Jess & The Bandits

The change of style hasn’t diminished Jess Clemons' ability to create some of the finest cast iron ballads and torch songs you’ll ever hear....
Jess & The Bandits : Live

Jess & The Bandits : Live

Last September, just as Jess Clemmons (QRO interview) was setting out with The Bandits on a U.K. tour in support of her new album, the gospel influenced Smoke and Mirrors, Hurricane Harvey struck her hometown of Houston, Texas, causing extensive damage to her mother’s home and necessitating the cancellation of the tour. Five months on and she’s back with us, kicking off the rearranged tour at Fruit in Hull on Tuesday, February 6th, and proving to the doubters (if there were any) that the change of style hasn’t diminished her ability to create some of the finest cast iron ballads and torch songs you’ll ever hear.

Kevin McGuire

Opening the show is up and coming Glaswegian country pop artist Kevin McGuire, who is also on a roll at the moment with the release of 2017’s debut EP Foreign Country leading to performances for the BBC and at the Nashville Meets London Festival.

Highlights of his set include the new single “Late, 3am”, which was an unusual up-tempo break-up song written from the perspective of a rejected lover who now unwillingly finds himself in demand again, and the last song of the set, “Alright Tonight”, which I’d recommend checking out soonest you have the chance. McGuire is one of a growing number of homegrown country performers who seem confident enough to produce authentically British country music without the need to slavishly follow U.S. music, although he is clearly influenced by the likes of Rascal Flatts and Sam Hunt.

Jess & The Bandits

Jess Clemmons has changed the line up of her band since I saw them last. They’re still Bandits of course, but they’re different Bandits, better suited to her new sound, on display on the fine new album, Smoke and Mirrors. There were still plenty of high powered country rock grooves of course, she hasn’t gone all wimpy on us all of sudden, and the show kicks off with “My Name Is Trouble” straight out of our favourites playbook before swinging into “Love Like That”, another favourite, and “I’m Not Going Home”, whose power shows the close connection between both sets of songs old and new.

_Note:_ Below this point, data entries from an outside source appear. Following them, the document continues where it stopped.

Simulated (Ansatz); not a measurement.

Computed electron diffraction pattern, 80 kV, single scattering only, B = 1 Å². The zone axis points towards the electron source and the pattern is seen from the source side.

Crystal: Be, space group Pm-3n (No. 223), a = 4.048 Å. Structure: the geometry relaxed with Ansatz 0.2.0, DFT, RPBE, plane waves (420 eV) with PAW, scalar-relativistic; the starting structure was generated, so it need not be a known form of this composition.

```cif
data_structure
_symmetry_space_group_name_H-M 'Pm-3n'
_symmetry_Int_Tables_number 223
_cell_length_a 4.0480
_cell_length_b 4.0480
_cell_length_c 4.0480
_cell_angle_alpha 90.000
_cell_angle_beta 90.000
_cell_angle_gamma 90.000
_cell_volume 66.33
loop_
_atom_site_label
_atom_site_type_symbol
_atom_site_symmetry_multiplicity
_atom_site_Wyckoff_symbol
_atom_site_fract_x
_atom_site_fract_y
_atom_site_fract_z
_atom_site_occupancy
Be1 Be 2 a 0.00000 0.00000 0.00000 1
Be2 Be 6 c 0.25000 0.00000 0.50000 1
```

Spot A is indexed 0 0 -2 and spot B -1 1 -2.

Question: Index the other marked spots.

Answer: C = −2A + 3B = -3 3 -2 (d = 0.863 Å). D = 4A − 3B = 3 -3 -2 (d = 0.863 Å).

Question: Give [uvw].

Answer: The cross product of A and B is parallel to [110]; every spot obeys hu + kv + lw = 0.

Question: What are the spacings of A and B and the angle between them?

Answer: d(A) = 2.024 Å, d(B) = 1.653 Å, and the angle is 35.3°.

Vocally she was in fine form – she’s as good a country singer as I’ve ever heard live – capable of a wide range of emotional colour, plus considerably more out-and-out charismatic sexiness than one person really ought to possess. It’s not fair, really it isn’t.

The set was a mix of the best of the two albums with highlights including “The World’s Still Round”, whose brooding verse exploded into some great rock and roll, “White Lies”, which slowed things down a little but has a classic ‘broken lives and shattered dreams’ feel to it, “Gone Girl” for which Clemmons channeled her inner Dolly Parton, and “Nitty Gritty”, which had the whole room singing.

By tradition the set includes a couple of covers – on this occasion it was “Mama Told Me Not To Come” and Bonnie Raitt’s “Love Sneaking Up”, which was followed by the outstanding track from Smoke and Mirrors, the gospel anthem of empowerment “Sister”.

And of course the show ends with some of real favourites – bring the house down rocker “Ready Set”, the emotionally supercharged “Fault Lines”, and to round it all off, “Single Tonight”.

A fine show from one of our favourite performers and if I get the chance I’ll try to catch another show later in the year. If you get the chance you should too.